I'm using the elimination of money in my argument, because that is my argument. The entire concept of money is best eliminated, it has no long term function, and in the short term we can make do with existing monetary systems there is no requirement to create another. It's a little hard to avoid the concept, when this is they very concept I am advocating. It has to be based around speculation as this hasn't actually happened yet - but I feel realistical variables have been applied in order to paint this fabrication with a realistical bent. Almost everything starts at the point of pure speculation up until the point it is actually manifested.
You probably would need this education, as whilst you recognise accurately the effects of deficit, you fail to understand with sufficient surplus the converse can be true. And this isn't surplus, it's beyond what demand can call for. The more people realise trying to hoard the bigger pile to be futile and walk away to find something fun to do, the more people will recognise the futility in this behaviour themselves.
Post-scarcity within itself is not an easy erradication of deeply embedded greed. But it is the easiest environment in which to quench it. It won't be an overly rapid transition - as previously mentioned, previous periods of initiatives like UBI should assist - greed is very deeply present in some, they may even die without learning such lessons - but this should not represent the majority IMHO, and over the next three generations it's incredibly likely to vanish as those growing up with infinite resources behave differently. I'm sure you can find plenty of changes that have wiped out daily habits in less than three generations.
Scaricity can cause great desperation, and much greed - Surplus can remove the cause for desperation itself. I would argue that's a pretty epic impact, on the scale of it. Easily as "impressive" as deficit and equally far reaching. When you factor in that surplus is possibly the more favoured feature, and everything this should enable, IMHO it's a clear winner. Ultimately it's of no concern, which would be the "more powerful operator" isn't really the argument, what is important is the concept that having something provides as much of an effect as not having something.
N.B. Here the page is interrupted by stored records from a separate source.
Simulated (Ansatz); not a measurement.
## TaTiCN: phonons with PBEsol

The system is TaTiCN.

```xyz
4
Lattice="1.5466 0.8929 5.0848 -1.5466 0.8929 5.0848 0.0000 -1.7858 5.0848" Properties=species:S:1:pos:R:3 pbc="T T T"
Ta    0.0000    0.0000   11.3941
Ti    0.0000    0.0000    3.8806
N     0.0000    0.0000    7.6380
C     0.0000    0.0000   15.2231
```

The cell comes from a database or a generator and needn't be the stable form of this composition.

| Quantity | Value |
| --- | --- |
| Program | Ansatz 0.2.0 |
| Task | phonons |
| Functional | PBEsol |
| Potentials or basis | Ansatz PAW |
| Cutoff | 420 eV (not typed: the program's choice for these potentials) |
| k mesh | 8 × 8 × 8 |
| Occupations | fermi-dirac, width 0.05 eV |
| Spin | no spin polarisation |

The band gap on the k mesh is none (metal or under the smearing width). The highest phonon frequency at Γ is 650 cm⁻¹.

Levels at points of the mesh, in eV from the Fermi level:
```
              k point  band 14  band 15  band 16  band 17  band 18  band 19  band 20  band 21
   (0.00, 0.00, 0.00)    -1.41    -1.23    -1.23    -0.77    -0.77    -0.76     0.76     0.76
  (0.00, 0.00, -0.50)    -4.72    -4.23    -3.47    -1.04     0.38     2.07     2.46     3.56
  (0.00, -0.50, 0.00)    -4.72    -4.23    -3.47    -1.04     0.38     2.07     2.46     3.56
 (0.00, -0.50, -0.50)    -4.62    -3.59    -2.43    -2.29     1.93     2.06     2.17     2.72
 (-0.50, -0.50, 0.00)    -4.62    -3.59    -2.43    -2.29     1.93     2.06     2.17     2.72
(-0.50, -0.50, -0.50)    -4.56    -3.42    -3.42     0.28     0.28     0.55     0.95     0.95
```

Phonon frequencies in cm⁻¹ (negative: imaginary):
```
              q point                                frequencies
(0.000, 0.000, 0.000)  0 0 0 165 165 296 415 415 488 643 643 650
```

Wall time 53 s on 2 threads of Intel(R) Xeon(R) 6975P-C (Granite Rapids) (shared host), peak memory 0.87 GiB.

At this stage being vague is all that is required. Vauge within itself won't work, there needs to be some flesh there obviously - it needs to be operating on a valid principle, or some attainable technique. You don't need to go into the historical processes of mining, metalurgy and industry - you can just say "a metal box" quite simply without requring much details beyond it's a container wanted to be softer than stone but harder than plastic. Once more details are viable for other concepts around that box you can begin to consider things like precise dimensions and shape and possibly even materials. By failing to go into more detail than "metal box" it leaves a lot of room for what this metal box will actually be. You can think this makes me look like an idiot if you wish. This ofc does not impact reality.
And seriously I'm not trying to sell an idea - the idea should sell itself. I have no need to convince, I only have reqiurement to observe concerns and explain how they are met. They'll be interested or they won't. As long as the absolute worst case senario is avoided, then it asks nothing of them.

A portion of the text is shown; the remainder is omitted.